Again, Mr Spedding very much over-estimates, I think, the consequences which are involved in the acceptance of that conjecture. No doubt a very large additional element of uncertainty is thus introduced into any conclusions respecting the priority of Shakspere's plays, based upon a comparison of the Quarto and the Folio of Richard III.; but it does not follow that the same uncertainty consequently attaches to the conclusions which are based upon an investigation of the eighteen other plays mentioned by Mr Spedding. Of course, each of these plays must be examined separately, upon its own individual merits; and it is only where we find an irresistible body of evidence similar to that which I hope to be able to adduce in the case of Richard III., that we shall be justified in concluding that the play under consideration has been manipulated by an unauthorized hand.

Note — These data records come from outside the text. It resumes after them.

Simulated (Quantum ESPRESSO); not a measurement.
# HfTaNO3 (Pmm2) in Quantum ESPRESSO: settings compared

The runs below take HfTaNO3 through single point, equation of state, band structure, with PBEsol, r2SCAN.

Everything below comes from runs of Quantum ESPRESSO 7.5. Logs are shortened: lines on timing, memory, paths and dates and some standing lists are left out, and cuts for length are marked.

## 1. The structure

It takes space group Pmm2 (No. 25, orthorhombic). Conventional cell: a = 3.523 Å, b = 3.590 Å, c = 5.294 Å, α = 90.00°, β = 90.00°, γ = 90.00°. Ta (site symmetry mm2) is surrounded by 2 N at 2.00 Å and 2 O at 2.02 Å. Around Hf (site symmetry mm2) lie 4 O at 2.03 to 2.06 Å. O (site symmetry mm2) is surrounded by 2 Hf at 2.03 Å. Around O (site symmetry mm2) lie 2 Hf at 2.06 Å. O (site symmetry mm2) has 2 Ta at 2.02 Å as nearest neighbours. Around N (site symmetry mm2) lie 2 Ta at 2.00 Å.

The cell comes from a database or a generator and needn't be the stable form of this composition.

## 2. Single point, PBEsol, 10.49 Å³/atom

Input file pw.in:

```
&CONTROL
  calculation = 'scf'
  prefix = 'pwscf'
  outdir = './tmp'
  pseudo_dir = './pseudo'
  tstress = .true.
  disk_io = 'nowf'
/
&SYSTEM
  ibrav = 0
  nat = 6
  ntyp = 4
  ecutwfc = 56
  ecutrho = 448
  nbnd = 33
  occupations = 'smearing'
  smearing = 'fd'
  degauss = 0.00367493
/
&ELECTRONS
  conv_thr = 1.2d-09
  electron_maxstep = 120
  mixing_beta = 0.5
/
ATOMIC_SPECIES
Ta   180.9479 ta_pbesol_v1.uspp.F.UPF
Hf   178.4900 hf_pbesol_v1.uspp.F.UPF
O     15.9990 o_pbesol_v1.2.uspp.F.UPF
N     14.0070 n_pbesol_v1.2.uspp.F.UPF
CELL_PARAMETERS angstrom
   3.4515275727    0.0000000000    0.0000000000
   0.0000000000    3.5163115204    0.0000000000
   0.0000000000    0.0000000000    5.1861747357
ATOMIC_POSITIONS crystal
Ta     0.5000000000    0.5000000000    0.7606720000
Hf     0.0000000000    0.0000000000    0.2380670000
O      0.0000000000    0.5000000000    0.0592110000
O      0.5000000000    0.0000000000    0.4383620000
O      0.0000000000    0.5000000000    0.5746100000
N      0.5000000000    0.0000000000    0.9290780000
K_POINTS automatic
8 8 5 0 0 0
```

The plan which I propose to adopt in my treatment of the subject, is the following: first, I shall discuss the examples cited by Mr Spedding under each of the six sections of his Paper. It will not be necessary to do more than enumerate those examples, in regard to which I agree with him; but in the other cases I shall state the precise reasons upon which my opinion is grounded. I shall then adduce a very large number of instances, merely selected out of a much larger number still, which were not mentioned expressly by the Cambridge editors in their preface, and consequently are not touched upon in Mr Spedding's Paper: instances, in which something original, striking, or forcible in idea or expression in the Quarto, is diluted into commonplace in the Folio. These were the passages which first convinced me that there is work in the Folio which is not Shakspere's. Fashions of speech no doubt may change; phrases and words may grow obsolete or die out even within the limits of a literary career; modes of thought or expression which were dear to the poet in his youth may grow distasteful to him in his maturity; the points of view from which he regards nature and human life may shift, as the years roll on; but amid all these elements of change, if he should think it worth while to revise his earlier work, we may be certain that he will never turn poetry into very weak and washy, albeit more regular, verse. Thirdly, I shall produce examples to show that the improvements which are essayed are altogether below what we should expect from Shakspere, if we suppose him assuming the character of a reviser of his own work. I shall show, upon the other hand, that these improvements are precisely what we might anticipate from a corrector of moderate capacity, setting himself to the task of 'dressing up' the play according to his lights. Fourthly, I shall show by printing in extenso the (so-called) inserted passages' of the Folio, along with their immediate context, and by a commentary upon them, that these inserted passages' must have been structural portions of the play as it was originally written. In connection with this part of the subject it will be necessary to take into consideration

the remark of Mr Spedding, that the metrical character of the 'inserted passages' corresponds with what we suppose to have been the stage of Shakspere's metrical development about 1602. Of course, if this could be made out, it would quash my theory that the Folio (corrector's manipulation apart) represents the play as it was first written. This question will therefore receive the attention which it certainly deserves. Lastly, I shall endeavour to show that the amount of blundering which my theory supposes to have been perpetrated by the printer of the first Quarto is not incredible; and here, at all events, I anticipate the ready sympathy of Mr Spedding, who has attributed such remarkable feats in this direction to the printer of the Folio.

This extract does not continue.